All of the fluidity within this film is anchored by a Latin American tradition: magical realism. I first fell in love with the genre through Pan’s Labyrinth, but The Mysterious Gaze of the Flamingo gives it a new queer identity. I was reminded of the writings of Pedro Lemebel, an openly gay Chilean writer who gave voice to the underrepresented trans community during the AIDS crisis and Chile’s dictatorship under Pinochet. Lemebel wrote about the brutality trans women experienced on the streets of Santiago, but he also wrote about the beauty and resilience of these women, as well as the effervescence of queerness. In the 1980s, queerness could mean ostracization from the rest of society, but it could also mean being free to express yourself and finding a family you would fight a war for. Queerness both brought inextricable pain, but also inextricable joy. If anything, it’s magical realism in its purest form.

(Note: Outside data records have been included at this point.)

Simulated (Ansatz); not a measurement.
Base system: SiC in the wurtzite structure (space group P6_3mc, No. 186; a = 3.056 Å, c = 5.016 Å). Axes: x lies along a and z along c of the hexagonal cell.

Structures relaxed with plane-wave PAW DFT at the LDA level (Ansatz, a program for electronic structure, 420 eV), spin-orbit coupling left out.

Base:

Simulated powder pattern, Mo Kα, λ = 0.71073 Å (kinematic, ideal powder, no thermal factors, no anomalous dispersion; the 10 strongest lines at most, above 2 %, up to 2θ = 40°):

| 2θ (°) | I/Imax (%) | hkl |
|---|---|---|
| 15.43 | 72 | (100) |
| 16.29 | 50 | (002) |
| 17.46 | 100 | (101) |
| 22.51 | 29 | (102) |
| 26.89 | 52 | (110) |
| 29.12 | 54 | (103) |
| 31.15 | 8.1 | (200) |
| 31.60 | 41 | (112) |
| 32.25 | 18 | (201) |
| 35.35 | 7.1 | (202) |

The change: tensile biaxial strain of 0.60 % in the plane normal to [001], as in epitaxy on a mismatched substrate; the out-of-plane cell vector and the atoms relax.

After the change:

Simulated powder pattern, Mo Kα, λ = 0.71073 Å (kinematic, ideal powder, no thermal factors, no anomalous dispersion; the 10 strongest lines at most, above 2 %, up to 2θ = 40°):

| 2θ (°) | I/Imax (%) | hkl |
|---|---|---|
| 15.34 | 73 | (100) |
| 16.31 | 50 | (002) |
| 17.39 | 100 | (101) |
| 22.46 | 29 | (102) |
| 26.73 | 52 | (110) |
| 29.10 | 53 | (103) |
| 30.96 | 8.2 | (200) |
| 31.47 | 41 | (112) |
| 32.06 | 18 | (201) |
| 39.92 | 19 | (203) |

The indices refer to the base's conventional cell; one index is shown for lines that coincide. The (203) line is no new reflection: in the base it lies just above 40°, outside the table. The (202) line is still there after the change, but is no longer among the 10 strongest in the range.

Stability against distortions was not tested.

Scenes involving the canteen lip-synching contests encapsulate the magical realism. When Lidia’s adopted mother Flamingo is performing, she is elegantly singing a love song like she is Madonna herself. She is control, she is enchanting, she has everyone in the audience holding onto every word. She is like a being from another world. Until her ex-lover Yovani interrupts the singing and calls her slurs, causing a fight that ends with Flamingo shaken. It’s a scene that transfixes you before hitting you in the face with the harsh reality. Even if there is a sanctuary in the brutal world of 1980s Chile, that feeling of freedom is fleeting. But what’s important is that it exists.



FURTHER THOUGHTS
- May Jacques Audiard never have peace after seeing this.
- I’m wondering which one of the ladies from Pose would fit in perfectly in this film. I feel like Blanca would do well.
- I’ve noticed magical realist films are at their best when they’re in rural areas. I think that’s intentional–crazy shit happens in the city everyday, but when you’re in the rural areas, doubt is always around the corner. It makes the private just a line that can be easily crossed.